March 29, 2018 by David Gambrill
Insurance companies have made it a priority to modernize their operations to connect with their customers digitally, but all the work they have been doing may be tilting too far in the direction of acquiring customers, one senior Canadian P&C executive says.
“When I see where people are spending, and what they are spending on, I see it very heavily tilted on the front end,” on the customer acquisition side of the business, said Sharon Ludlow, who spoke to Canadian Underwriter Wednesday upon joining the board of directors at EIS Group. “What’s more appropriate, in my view, is a much broader view across all of the technology in an insurance company.”
In addition to front-end customer acquisition, including a CRM (customer relations management) system, other insurer functions requiring technology updates include policy administration, billing, and claims systems. To be successful, insurers need to make sure their technology updates are balanced across all core aspects of the business.
“Digitizing the back end is the place where you will leverage all of the benefits of the front end, because you have to have the platform and the communication between all of those aspects in order to get the best benefit for the insurers and the customers,” Ludlow said.
“You actually get [the benefits] across your end-to-end value chain in the company, and therefore you are servicing your customers and potentially acquiring your customers faster — all of those good things. It makes for a much more efficient process and a much more profitable insurer in the long term.”
Ludlow is head of insurance investment strategy at OMERS, as well as a past president of Aviva Canada and Swiss Re Canada. She was recently welcomed into the board room of EIS Group, a global core and digital platform provider for insurers. Based in San Francisco, California, EIS Group offers technology services to Desjardins General Insurance and Alliance Industrial in Canada, among its Canadian clients.
In an interview, Ludlow cited a Deloitte study that suggested that almost one-third of 1,400 insurtechs offered some kind of front-end insurance solution. “When I step back and look at that, I think, ‘Wow, there’s a balance there that needs to be titled a little more broadly across all the aspects of the value chain.”

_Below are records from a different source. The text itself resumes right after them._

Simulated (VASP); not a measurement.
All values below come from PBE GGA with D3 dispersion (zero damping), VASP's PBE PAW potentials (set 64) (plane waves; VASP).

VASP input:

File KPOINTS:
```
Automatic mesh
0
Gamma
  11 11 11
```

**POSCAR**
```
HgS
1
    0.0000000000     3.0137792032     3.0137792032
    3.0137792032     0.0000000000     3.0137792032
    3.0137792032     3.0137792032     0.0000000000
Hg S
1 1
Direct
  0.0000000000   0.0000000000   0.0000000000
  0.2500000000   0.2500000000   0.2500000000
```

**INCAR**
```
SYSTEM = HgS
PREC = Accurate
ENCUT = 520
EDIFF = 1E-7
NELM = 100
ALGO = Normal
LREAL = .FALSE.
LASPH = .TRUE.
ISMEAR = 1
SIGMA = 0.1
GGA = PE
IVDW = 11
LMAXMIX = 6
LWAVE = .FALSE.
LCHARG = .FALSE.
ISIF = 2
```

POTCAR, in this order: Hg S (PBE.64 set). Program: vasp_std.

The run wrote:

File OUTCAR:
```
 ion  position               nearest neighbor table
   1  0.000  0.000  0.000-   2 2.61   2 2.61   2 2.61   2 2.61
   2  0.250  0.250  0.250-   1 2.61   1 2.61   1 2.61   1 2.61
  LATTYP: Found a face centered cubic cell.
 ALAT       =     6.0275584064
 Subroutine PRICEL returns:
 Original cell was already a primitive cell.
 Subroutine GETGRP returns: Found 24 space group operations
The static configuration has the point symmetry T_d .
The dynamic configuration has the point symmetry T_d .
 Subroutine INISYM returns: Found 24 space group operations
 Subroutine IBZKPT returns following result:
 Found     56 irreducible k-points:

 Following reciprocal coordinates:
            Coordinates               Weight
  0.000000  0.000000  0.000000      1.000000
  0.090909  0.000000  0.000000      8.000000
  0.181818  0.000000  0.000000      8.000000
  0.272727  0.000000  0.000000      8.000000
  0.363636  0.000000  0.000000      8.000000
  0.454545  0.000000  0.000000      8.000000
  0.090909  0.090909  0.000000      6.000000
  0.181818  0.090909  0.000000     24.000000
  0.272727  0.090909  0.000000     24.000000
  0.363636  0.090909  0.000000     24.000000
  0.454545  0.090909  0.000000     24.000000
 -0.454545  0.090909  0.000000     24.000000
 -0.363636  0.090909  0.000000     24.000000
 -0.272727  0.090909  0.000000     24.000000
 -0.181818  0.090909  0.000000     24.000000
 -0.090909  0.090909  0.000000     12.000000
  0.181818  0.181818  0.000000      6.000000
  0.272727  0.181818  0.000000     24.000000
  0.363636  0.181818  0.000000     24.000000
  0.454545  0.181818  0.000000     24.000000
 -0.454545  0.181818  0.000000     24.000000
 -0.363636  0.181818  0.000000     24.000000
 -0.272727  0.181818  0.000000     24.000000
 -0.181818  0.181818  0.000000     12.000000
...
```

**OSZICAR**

How much work needs to be done on the back end?
“A lot,” Ludlow replied. “Not all companies are looking across every element and upgrading them at the same time. Very few, for example, started with the premise that we should put all of this in the cloud. If you start with that as your premise, ‘If we do this in the cloud, and we are going to do this on a modular basis,’ you will find that the end solution will work seamlessly together.”